Greensea Delivers Four Systems in May

SeaDiscovery.com
Thursday, May 30, 2013
Workclass ROV interface with route automation, station-keeping, and dynamic positioning modules deployed on a touchscreen. (Photo: Greensea Systems, Inc.)

Greensea Systems, Inc., a developer of software for unmanned vehicles, marked the end of a successful 18-month R&D effort with the delivery of four navigation and control systems in May. The deliveries consisted of navigation and control software suites for a standalone Inertial Navigation System (INS), a 1,000-meter rated commercial AUV, a 6,000-meter workclass ROV and a retrofit for a miniature ROV. The recently completed R&D effort focused on modularizing Greensea's software architecture to allow for more flexibility in scope and increased portability across hardware platforms. This restructuring extends the capabilities of Greensea's INS technology through the modular addition of proven control, automation and communication modules.

"The range of requirements and platform types spanning these deliveries speaks to the power of the new architecture," said Ben Kinnaman, President of Greensea. "We are particularly excited about the full autonomy packages we are delivering to ROVs. We are finding this technology allows unprecedented accuracy, performance, and efficiency in ROV operations."

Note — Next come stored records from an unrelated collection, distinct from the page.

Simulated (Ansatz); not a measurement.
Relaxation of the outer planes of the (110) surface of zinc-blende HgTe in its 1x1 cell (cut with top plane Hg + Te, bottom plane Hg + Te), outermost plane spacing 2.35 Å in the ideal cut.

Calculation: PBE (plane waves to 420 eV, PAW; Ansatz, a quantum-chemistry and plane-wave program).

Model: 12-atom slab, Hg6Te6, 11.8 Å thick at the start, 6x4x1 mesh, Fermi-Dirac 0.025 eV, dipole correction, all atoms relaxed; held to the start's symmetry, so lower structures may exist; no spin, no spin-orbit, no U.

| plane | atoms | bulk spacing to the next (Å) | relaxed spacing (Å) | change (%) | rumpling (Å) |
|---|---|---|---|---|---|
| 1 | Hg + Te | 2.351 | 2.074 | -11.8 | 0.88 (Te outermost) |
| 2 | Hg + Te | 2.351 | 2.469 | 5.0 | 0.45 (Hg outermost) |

Both ROV systems delivered in May provided autonomous operating modes, route following, station keeping, dynamic positioning and vehicle control on top of an integrated INS core. While the workclass system was tightly integrated during the factory build, the miniature ROV system was a retrofit to a commercially available system using a separate small pressure vessel on the vehicle that integrated to the original topside interface and original vehicle subsystems. Both systems performed well during sea trials, demonstrating full autonomous functionality complementing traditional pilot-based ROV operation.

Greensea's architecture is a modular framework of software modules that plug into a core inertial navigation engine to add specific capabilities or configurations. The four deliveries in May illustrate some of the configurations possible. The standalone INS utilized only Greensea's core inertial engine to provide a fully integrated and aided inertial navigation capability in an instrument package. The commercial AUV system delivered mission planning, autonomous operation, vehicle control and payload control in addition to inertial navigation.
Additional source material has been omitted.